[Python-Dev] shouldn't we be considering all pending numeric proposals together?

Guido van Rossum guido@digicool.com
Wed, 25 Jul 2001 10:38:29 -0400


> I just "discovered" the loooong threads on c.l.p about PEP 238 --
> looks like Guido is getting flamed badly here and I certainly don't
> want to add to this, so just to summarize my previous post: the
> only issue I have with PEP 238 (and all other PEPs trying to change
> basic numeric properties in wild ways ;-) is backwards compatibility.
> 
> IMHO, these are all great feature to have in a nice language, it's
> just that the path to these features should be carefully laid
> out and this is probably *much* harder to get right than the
> features themselves.

Yup, and that's what I'm focusing on in my responses.  I plan to lay
out a very careful compatibility track and discuss *that* with the
community in earnest.

> BTW, I intend to make the mxNumber types subclassable once the
> dust has settled over the PEP 253 (subclassing builtin types) 
> et al. features. 

Very cool.  All extension types should be subclassable!  (Also all
built-in types.  But that's my job. :-)

> I believe that this should provide a nice base for experimenting
> with rationals, long integers, etc. For example, it might turn
> out that having int / int create a rational number would
> solve most of the problems mentioned on the various threads about
> PEP 238 since rationals don't lose precision and simply defers the
> conversion to either integers or floats to the point where one of
> the two interpretations is actually needed by the code, e.g.
> an "i" parser marker will invoke truncation to an integer while
> float(result) will apply the conversion to a floating point 
> number. If we make rationals a subtype of integers we wouldn't
> even have PyInt_Check() problems at C level.... hmm, I'm getting
> carried away.

For the folks concerned about code breakage, it doesn't make much of a
difference whether 1/2 returns a float or a rational -- in both case
the integer division property that they want is broken.

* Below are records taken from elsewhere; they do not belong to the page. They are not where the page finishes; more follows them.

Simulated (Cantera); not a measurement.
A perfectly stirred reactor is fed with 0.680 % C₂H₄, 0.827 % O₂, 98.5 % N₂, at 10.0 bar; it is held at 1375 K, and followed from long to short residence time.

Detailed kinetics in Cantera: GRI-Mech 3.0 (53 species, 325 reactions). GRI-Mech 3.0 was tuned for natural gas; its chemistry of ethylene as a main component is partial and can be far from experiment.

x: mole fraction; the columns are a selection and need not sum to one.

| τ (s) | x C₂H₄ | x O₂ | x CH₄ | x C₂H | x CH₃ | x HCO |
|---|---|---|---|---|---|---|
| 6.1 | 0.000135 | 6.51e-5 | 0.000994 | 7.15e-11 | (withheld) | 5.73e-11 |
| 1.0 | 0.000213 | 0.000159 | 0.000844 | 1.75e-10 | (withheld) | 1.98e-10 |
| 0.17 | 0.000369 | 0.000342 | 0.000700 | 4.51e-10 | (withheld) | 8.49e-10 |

I actually expect that most conversion jobs will be easy -- all those
folks who suffer from "Extreme Fear of Floating Point" (as Tim calls
it) can simply change every / into a // in their program (using a tool
that properly tokenizes) and they should be done, since most likely
their code never uses floating point. :-)

--Guido van Rossum (home page: http://www.python.org/~guido/)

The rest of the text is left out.